There is a modicum of mystery surrounding the hook’s origin. Different clans have varying stories to which they trace its provenance, and many of them involve communication between animals and humans.
The wealth of technological, cultural and ecological significance behind the hooks prompted Sealaska Heritage Institute to promote and preserve them from multiple angles.
“Our Grandparents’ Names on the Land,” the new exhibit at the Walter Soboleff Building in downtown Juneau, features an interactive multimedia component called “Halibut, Attack The Hook!” It covers the history, technology, and spiritual side of the hooks and includes footage of Barlow and George fishing and demonstrating how to use the hook.
Thomas George wrapping the baiting line around the upper arm of a wood halibut hook using herring as bait.

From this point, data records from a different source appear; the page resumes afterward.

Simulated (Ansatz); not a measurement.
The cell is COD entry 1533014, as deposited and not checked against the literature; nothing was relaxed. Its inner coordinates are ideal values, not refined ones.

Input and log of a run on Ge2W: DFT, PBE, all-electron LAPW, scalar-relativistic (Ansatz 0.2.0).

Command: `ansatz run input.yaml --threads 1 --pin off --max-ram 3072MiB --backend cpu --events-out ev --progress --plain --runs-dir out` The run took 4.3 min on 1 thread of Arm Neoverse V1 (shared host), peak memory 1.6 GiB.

Sealaska Heritage Institute also incorporates the hooks into its Open the Box Math and Culture Academy, using the tool’s unique design and engineering to teach science and math concepts to Northwest Coast students. The institute is also publishing a traditional halibut hook source book which will be available at the Sealaska Heritage Store this summer.
Several classes covering the carving, history, technology and use of the hook, including one taught last spring by Thomas George, have also been offered.
“There are a lot of people that don’t know how to use them,” George said. “That’s why I teamed up with Sealaska Heritage Institute to put it out there.”
Now that it’s out there and being re-introduced to the public, people are enthused about reconnecting with this part of their heritage and joining in the revival.
“I want to be part of its resurrection,” said Cultural Tourism Supervisor for the Hoonah Indian Association Donald Starbard, who took George’s class. “It’s not going to die and I feel good about that.”
For the last five years, Starbard has been making hooks as art pieces rather than functional fishing tools. The hook’s unique design, natural materials and intricate symbolic carvings make them coveted Alaska Native art pieces.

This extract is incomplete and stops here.